OK. I think it does make things easier to normalize this a bit, so that
ScriptParser::parse_cmd() doesn't have to worry about all of the various
spellings. If we recorded a single bit for "this was quoted" alongside
the heredoc contents, that would be plenty. But as I (erroneously) said
elsewhere, we can worry about that later if we find something useful to
do with it.

> There's another weird throwback to chainlint.sed in
> Lexer::scan_heredoc_tag() where it transforms `<<-` into `<<\t`, which
> is potentially more than a little confusing, especially since it is (I
> believe) totally unnecessary in the context of chainlint.pl.

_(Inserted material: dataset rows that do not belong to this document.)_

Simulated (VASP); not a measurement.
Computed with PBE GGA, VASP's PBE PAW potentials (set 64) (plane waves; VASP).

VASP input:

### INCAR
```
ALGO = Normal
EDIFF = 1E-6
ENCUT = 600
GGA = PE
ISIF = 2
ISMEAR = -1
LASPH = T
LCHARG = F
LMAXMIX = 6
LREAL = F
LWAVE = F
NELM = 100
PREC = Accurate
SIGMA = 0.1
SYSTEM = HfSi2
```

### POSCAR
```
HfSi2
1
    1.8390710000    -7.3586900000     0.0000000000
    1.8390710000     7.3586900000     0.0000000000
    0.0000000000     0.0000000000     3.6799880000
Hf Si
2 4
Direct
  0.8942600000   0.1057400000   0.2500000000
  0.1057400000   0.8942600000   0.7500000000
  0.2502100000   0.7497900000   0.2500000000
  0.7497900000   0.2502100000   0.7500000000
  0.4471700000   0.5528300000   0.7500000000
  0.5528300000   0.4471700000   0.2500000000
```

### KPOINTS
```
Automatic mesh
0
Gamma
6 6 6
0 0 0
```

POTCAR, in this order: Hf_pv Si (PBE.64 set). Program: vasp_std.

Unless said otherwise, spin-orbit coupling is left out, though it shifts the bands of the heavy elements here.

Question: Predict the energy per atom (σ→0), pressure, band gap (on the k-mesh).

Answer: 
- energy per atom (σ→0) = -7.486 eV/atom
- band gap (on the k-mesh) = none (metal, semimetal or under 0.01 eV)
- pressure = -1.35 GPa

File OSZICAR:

Ah, I hadn't noticed that. Looks like we use it in swallow_heredocs() to
read the tag data itself. But importantly the token stream still has
the correct original in it, which we need to correctly match in
ScriptParser::parse_cmd().

> > I think that is OK for our purposes here, though we might
> > in the long run want to raise a linting error if you accidentally used
> > an interpolating here-doc (it's not strictly wrong to do so, but I think
> > we generally frown on it as a style thing).
> 
> Such a linting warning would probably have to be context-sensitive so
> it only triggers for test_expect_* calls.

Yes, definitely.

-Peff